There’s more: Bookmark our guides with all the best things to do in Florida Keys and best things to do in Key West.

Seaplane parked at the edge of the water in Dry Tortugas National Park, FL
Dry Tortugas is only reached by boat or seaplane.

Where to stay in Florida Keys

There are many good places to stay in Florida Keys. With an abundance of keys to choose from, there’s an island for every occasion and mood.

  • Stay in Key Largo – It’s the first Florida Keys island but still offers quintessential places to stay. Up here you’re in the front row for John Pennekamp and day trips to Everglades.
  • Stay in Islamorada – You find some of the most iconic Florida Keys resorts in Islamorada. Its heart of activity, Upper Matecumbe Key, also provides a welcome selection of restaurants and bars.
  • Stay in Marathon – Offering all the amenities you need, including the calming Sombrero Beach, there’s much to like about Marathon. As a bonus its central location makes Florida Keys day trips easy.
  • Stay in Lower Keys – Do you want to wake up at a hotel in an area where it’s just you and the sun? The Lower Keys is a base for travelers who prefer a really quiet time.
  • Stay in Key West – Stay in Old Town for the best access to all that Key West has to offer. Here, in a vibrating area loaded with attractions, you within steps have all you need for an unforgettable Florida Keys vacation.

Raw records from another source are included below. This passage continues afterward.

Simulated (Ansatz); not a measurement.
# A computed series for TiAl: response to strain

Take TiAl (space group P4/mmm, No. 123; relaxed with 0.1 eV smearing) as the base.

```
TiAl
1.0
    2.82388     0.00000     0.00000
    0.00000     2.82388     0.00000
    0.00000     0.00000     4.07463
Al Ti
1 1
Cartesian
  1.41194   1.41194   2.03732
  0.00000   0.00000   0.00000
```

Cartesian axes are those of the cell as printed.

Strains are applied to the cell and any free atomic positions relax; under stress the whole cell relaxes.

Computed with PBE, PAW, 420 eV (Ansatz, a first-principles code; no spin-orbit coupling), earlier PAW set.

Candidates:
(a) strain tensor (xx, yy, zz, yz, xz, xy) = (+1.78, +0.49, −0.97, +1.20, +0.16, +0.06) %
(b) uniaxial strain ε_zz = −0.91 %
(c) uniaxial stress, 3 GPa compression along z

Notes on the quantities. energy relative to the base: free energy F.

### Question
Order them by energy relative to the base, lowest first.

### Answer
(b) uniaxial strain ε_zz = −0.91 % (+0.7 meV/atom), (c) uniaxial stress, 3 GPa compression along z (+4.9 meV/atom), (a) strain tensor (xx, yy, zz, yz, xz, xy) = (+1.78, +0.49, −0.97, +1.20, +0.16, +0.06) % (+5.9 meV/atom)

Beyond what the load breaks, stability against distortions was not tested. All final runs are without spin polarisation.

Related: Check out our complete guide to where to stay in Florida Keys.

Boardwalk in Marathon, Florida, lined by white houses and palm trees on the right side and calm water on the left
Go to bed in Florida Keys’ Marathon.

Florida Keys hotels

Spoiling you with options, there’s everything from beachfront resorts to charming inns in the Florida Keys. However, the region is hard to navigate for the budget traveler.

  • Islander Resort – Check in at a beautifully landscaped Islamorada resort that has become a Florida Keys institution. The Islander Resort has its own beach and is surrounded by tranquility.
  • Moorings Village – Do you hang out on Netflix a lot? The Moorings Village is that gorgeous resort in Bloodline, also known as the Rayburn House.
  • Almond Tree Inn – Almond Tree Inn is a lovely Key West base. The central Key West hotel, radiating tropical vibes, gives you effortless access to the southernmost city’s best sights.
Sun reaching through palm trees on sandy Florida Keys beach during sunset
Florida Keys is synonymous with tropical vibes.

Best beaches in Florida Keys

The beaches in Florida Keys are not as wide and sandy as those you find elsewhere in Florida, such as in Miami or on Marco Island. Still there are several gems for those lazy Florida Keys days.

  • John Pennekamp Beach – Most of all John Pennekamp State Park is famous for its snorkeling and diving. However, the Key Largo park also has a beach that’s a good introduction to the Florida Keys waters.
  • Sombrero Beach – Say hello to crystal-clear water, soft sand and swaying palm trees. Marathon’s Sombrero Beach is appreciated by both human and turtles, which nest on the beach from April to October.
  • Bahia Honda Beach A few islands past the iconic Seven Mile Bridge, Bahia Honda Beach is a marine sanctuary within Bahia Honda State Park. Snorkel in the water or just take in the views of the picturesque Bahia Honda Railroad Bridge.
  • Fort Zachary Taylor Beach – The beach in Fort Zachary Taylor State Park, hidden at Key West’s western end, is fringed by clear water full of marine life. Yet it peaks as the sun starts to sink into the Mexican Gulf, creating a colorful spectacle.
Derelict Bahia Honda Rail Bridge as seen from the shoreline of Bahia Honda State Park
Picture-perfect Bahia Honda Beach.

Tips for visiting Florida Keys

Florida Keys is welcoming like few other places in the world. But with these tips you can make your Florida Keys trip even better.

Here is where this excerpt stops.